Self policing and policing others

In any community, there are always people who want to police things. People who want to be gatekeepers and set standards and say who is allowed in and who is not good enough. It is of course a position of power to be able to force others out, or define the boundaries. To be the person whose version of ‘the right way’ becomes definitive is a powerful place to be. Are you doing folk music right? Is your take on Steampunk really Steampunk enough? Are you a proper Druid? Are you a real geek? Do you know enough to be entitled to call yourself a fan of X, Y or Z?

It’s bloody miserable stuff. Mostly what it creates is discomfort, drama, power struggles, resentment and an undermining of creativity and new thinking. I can’t think of a single example of someone trying to play gatekeeper in a community in this way where things have been better and happier as a direct consequence.

If you think there’s a right and proper way to do things, it is better to lead by example. Live your truth. Demonstrate why your way is good, or best, or the only possible way. People may or may not agree with you. We have the right to make our own rules for ourselves, that’s fine. We have the right to adopt the ways of doing things that we see and are inspired by. There’s nothing wrong with following, and everything wrong with being told that you have to follow.

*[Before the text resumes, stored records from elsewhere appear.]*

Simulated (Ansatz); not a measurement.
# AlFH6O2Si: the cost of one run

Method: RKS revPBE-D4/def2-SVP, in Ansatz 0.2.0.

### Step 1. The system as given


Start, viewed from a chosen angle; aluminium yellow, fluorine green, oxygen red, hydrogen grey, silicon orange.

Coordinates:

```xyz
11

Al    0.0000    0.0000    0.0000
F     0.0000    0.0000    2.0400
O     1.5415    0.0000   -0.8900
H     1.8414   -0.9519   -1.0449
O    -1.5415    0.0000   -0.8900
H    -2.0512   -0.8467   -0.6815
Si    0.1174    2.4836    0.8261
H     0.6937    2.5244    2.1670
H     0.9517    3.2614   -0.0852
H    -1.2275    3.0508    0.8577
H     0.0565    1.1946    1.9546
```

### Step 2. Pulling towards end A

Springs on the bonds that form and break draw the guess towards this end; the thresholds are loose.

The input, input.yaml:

If you really are right about things then it will be self evident and people will come onboard. If your ideas are brilliant and persuasive, exposure will be enough to persuade people. Anyone who has to bully and harass people into agreeing with them is not really demonstrating a belief in the intrinsic excellence of what they’re advocating.


About Nimue Brown

Druid, author, dreamer, folk enthusiast, parent, wife to the most amazing artist -Tom Brown. Drinker of coffee, maker of puddings. Exploring life as a Pagan, seeking good and meaningful ways to be, struggling with mental health issues and worried about many things. View all posts by Nimue Brown

7 responses to “Self policing and policing others

  • Ella Dour

    Have you seen how gatekeeping dynamics impact the trans community? I’m going to be writing about that soon.

  • Christine Valentor

    Brilliant post, and I agree, it is miserable stuff, all the gate keeping! One thing I have learned in my semi-evolving wisdom is that there’s no such thing as “one size fits all.” 🙂

  • Signposts, not gatekeepers | Druid Life

    […] wrote recently about gatekeeping and why I don’t much like it. There are of course better ways to do things. For the person who wants to improve standards in any […]

  • Robin

    Agree to a point but I often wonder how often self-evident truths are really as self-evident as their advocates think. What to one person is a blatantly good way of doing things passes another by completely. Gatekeeping is frequently caustic, especially in the realms of identity politics, but equally I have been in groups that formed to do X then later someone joins who insists that the group changes to meet their wish to do Z until half the original members leave because it’s no longer doing what they joined for (and I’ve often been left wondering why the recent arrival didn’t join a group, or start a group, doing Z if that’s what they wanted all along anyway – there seems to be a fair few people around who enjoy the experience of taking over and changing a group in preference to finding or starting one that meets their needs).